I once asked her about her name. “I was born at Christmas,” she chuckled. “My parents had no choice.”
Shiny names like Faith or Charity are such a risk. I mean, what if you end up naming your kid Hope, and she’s as hopeless as they get? My parents were going to name me Holly because of my December birthday, but somehow I think they just knew. I just have too much snark in me to carry it off.
Faith can lounge about and be faithful, but Joy has its own one-person show.
But that name Joy comes with extra packaging. Joy needs to be smiley and chirpy, right? There should be singing, with small birds circling about. Faith can lounge about and be faithful, but Joy has its own one-person show. This is not sustainable, unless you’re Liza Minelli, and even that didn’t work out so well for her.
So I find joy a bit suspect. It’s like back when I took my boys to a birthday endurance event at Chuck E. Cheese. I would lean against a wall, arms crossed, waiting. Sure, it’s all bright lights and music for now, but somebody is going to run out of tokens, and the crying will commence.
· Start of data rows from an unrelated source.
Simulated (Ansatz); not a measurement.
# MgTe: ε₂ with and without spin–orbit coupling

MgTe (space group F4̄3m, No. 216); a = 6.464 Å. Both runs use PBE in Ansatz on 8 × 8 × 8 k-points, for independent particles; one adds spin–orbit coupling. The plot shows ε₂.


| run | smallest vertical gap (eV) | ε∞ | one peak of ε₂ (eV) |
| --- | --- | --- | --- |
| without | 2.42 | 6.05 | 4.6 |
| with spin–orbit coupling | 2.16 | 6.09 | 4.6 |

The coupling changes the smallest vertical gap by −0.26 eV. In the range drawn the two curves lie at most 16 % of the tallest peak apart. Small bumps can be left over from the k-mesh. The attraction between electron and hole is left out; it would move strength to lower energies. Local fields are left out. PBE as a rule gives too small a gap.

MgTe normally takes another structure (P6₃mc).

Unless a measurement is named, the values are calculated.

It’s a lot of pressure to be named Joy.
We all are, incidentally.
Over the duration of this impossible year, I have reminded myself that I am called to be joyful. Many mornings, this seemed kind of impossible, so I went with my litany of comfort: “I am yours,” I would pray in my little room at the top of our house in the gathering dawn. Anxiety would roam around the corners of my prayers, and I would stare up at my ceiling cobwebs and search for joy. Uncertainty was my constant companion, and it hurt. I would breathe my prayers, in and out: “You are mine, and I am yours, and you named me, all brand-new, every day. Even today.” The pain would lessen, and I would start another 24 hours.
I get a little tense about joy. Joy is for Christmas. It’s a Christmas word, not a today word. And this year seems to be always winter and never Christmas.
Many years ago my boys and I were visiting my father-in-law’s church at Christmas, and at some point in the service there was a readers’ response where we followed along with the preacher. One portion of the reading pertained to the congregation rejoicing and it ended up sounding like this:
Pastor: In a somber tone, I say that we shall rejoice always. We have joy in our hearts. Really.
Congregants: We shall match your somber tone and raise it to 11 because we all sound super somber. But yes, joy.
Pastor: And now I chime in again here, somber somber and so on about the joy.
Congregants: And here we are again and is it time for a nap soon. Blar, blar, blar. And there is a lot of joy.
With Jesus, we are deeply understood and seen. This is joy.
At this point, Charlie, barely five years old, leaned over to me, and whispered, “WELL, IT DUDN’T SOUND LIKE IT.”
I snorted.
We all know that the snort-laugh has no place in church, which of course immediately interested Henry, my four-year-old, and then we three started that silent, frantic laughing thing that only happens when it’s highly inappropriate. My shoulders were convulsing and I longed to breathe, but doing so would release the laughter over the whole congregation, and that would be a big mistake. Charlie didn’t work as hard at silencing his laughter. And there we all were, Charlie, Henry, and I, tethered together in helpless laughter (not the husband though because he’s a monster), and God was there too, joining in on our private joke.
So maybe joy is connection. It’s allowing for my own tiny insurrection in a church pew, and for my boys to see that their mother is a lunatic. Maybe joy can be a bit of a rebel.
As we walked out to the car after the service, my husband asked about my shortage of manners, and I shrugged and said, “We had a lot of joy.”
With Jesus, we are deeply understood and seen. This is joy.
Joy is also faith. It’s the release of “I believe, help my unbelief,” acted out. I have joy, help me in my joylessness. It’s a bit brazen if you ask me. I tell God I’m feeling unable to feel joy, and he answers, “That’s okay. You are joy.” And I look around, patting at my pockets like I dropped it somewhere. Wrestling with the concept of joy is sort of like when I tell my boys, “You gotta have faith,” and their faces scrunch up, trying to faith harder, which completely misses the point but is still very cute.
In my dark mornings, my office window overlooks a quiet backyard. My garden is brown, listless in the late fall; weary tomato plants don’t seem to harbinger anything but more of the same, long days. My prayers continue. But joy tells us Christmas is coming. We must listen. In the middle of October, we know it is coming. We knew it back in April, too. We know it every day, even today, that Christmas is coming.
We are Easter people, and for us, Christmas will always come.